Spineless: Susan Middleton’s Mesmerizing Photographs of Marine Invertebrates

The mystery of marine life has compelled humanity for millennia, from ancient Indian mythology to Aristotle, who was the first to outline the distinction between invertebrates and vertebrates in his Historia Animalium. Perhaps because we ourselves sprang from the oceans, these creatures and their habitats have long lent themselves to our tendency toward thinking with animals. Even David Foster Wallace turned to the primordial seas of metaphor in his legendary Kenyon College commencement address, which came to be known as This Is Water after its central clarion call for “awareness of what is so real and essential, so hidden in plain sight all around us, all the time, that we have to keep reminding ourselves over and over: ‘This is water. This is water.’”
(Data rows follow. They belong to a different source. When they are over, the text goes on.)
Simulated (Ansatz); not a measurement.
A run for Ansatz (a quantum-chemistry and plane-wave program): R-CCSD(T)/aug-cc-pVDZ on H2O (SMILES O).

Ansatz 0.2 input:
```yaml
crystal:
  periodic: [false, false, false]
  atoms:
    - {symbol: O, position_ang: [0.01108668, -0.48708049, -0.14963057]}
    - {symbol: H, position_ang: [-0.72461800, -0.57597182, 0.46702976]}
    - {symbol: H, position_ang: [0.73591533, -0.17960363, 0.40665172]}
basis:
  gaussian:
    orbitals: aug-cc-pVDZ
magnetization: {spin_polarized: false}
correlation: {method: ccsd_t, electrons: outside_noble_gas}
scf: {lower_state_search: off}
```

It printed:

In Spineless (public library), visual artist, educator, and explorer Susan Middleton turns her luminous lens to one particularly underappreciated aspect of these real and essential invisibilia: the exquisite and enigmatic world of marine invertebrates, which represent 98% of the known animal species in the oceans and are thus the backbone of life on our blue planet, on which 97% of the water is ocean. Indeed, this is water.

Red-eye medusa (Polyorchis penicillatus)
© Susan Middleton

Using a special photographic technique she developed, Middleton captures an astounding diversity of creatures, ranging from giant squid to tiny translucent jellyfish to two species so new to science — the Kanola squat lobster and the Wanawana crab — that they have been formally named based on the very individuals in the book. Her photographs are at once austere and deeply alive — against the plain black or white background, these creatures fill the frame with striking intimacy of presence.

Opalescent nudibranch (Hermissenda crassicornis)
© Susan Middleton
Stubby squid (Rossia pacifica)
© Susan Middleton

Middleton’s fascination with marine invertebrates began more than a quarter century earlier, while working on a project to photograph one hundred endangered species. One of them was the shrimp tadpole — a tiny, unassuming, yet utterly remarkable creature that lived on Earth long before fish evolved and has remained practically unchanged for 250 million years, developing clever strategies for survival despite its defenseless body. Middleton writes:

That was the beginning of my obsession with the world of invertebrates.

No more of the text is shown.